Using AI Agents for Asset Recognition and Annotation in 3D Scenes (Part 2)

The previous article focused on the search problem. We changed free-form 3D exploration into coverage scanning based on a top-down orthographic view, and improved valve inventory recall from around 40% to around 90%. The system can now scan the main regions much more consistently.

But coverage scanning only gets targets into view. Before a target becomes part of the final inventory result, it still needs to go through detection, localization, merging, and verification.

The next problem is candidate generation and verification.

The current flow is roughly this: first, use 2D detection on orthographic tiles to find possible valve locations; then use 3D verification from more suitable viewpoints to confirm those candidates. The 2D stage acts more like a proposal generator, trying to find as many possible targets as possible. The 3D stage acts more like a verifier, filtering out candidates that are clearly wrong.

2D Detection: Generating Candidates First

After orthographic coverage scanning, each tile is sent to a vision model for detection. The goal of this stage is not to produce the final inventory result directly. The goal is to generate candidates.
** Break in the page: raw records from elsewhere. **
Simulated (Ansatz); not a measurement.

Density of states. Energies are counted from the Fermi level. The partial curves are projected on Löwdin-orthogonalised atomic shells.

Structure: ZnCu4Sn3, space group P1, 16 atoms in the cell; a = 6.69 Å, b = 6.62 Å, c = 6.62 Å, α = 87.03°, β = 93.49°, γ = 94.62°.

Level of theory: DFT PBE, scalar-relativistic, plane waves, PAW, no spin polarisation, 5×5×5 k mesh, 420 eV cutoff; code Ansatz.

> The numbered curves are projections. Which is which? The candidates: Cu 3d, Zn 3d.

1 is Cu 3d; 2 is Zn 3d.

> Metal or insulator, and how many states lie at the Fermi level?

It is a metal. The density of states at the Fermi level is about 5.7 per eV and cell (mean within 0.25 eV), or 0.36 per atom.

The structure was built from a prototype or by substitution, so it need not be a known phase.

The current 2D detection metrics are roughly:

Metric	Value
Precision	Around 69%–71%
Recall	Around 60%–63%

This result tells us two things.

First, 2D detection already finds a meaningful number of targets. It is not random guessing. Around 70% of its candidates are correct.

Second, it still misses many targets. A recall of 60%–63% means that a significant number of valves never become candidates in the 2D stage.

In this system, 2D detection recall is critical. The verification pipeline only processes candidates that already exist. If a valve is not proposed in the 2D stage, 3D verification will never see it.

3D Verification: Mostly Filtering False Positives

The 2D stage produces false positives. Around valves, there are often pipes, flanges, platform structures, supports, and other equipment. In a top-down view, these can easily blend together. To reduce false positives, we send 2D candidates into 3D verification.

3D verification observes the area around a candidate from viewpoints that are better for recognition. Many assets are hard to identify from directly above, but easier to judge from a side or oblique view. The verification stage returns a verdict such as confirmed, refuted, or unverified.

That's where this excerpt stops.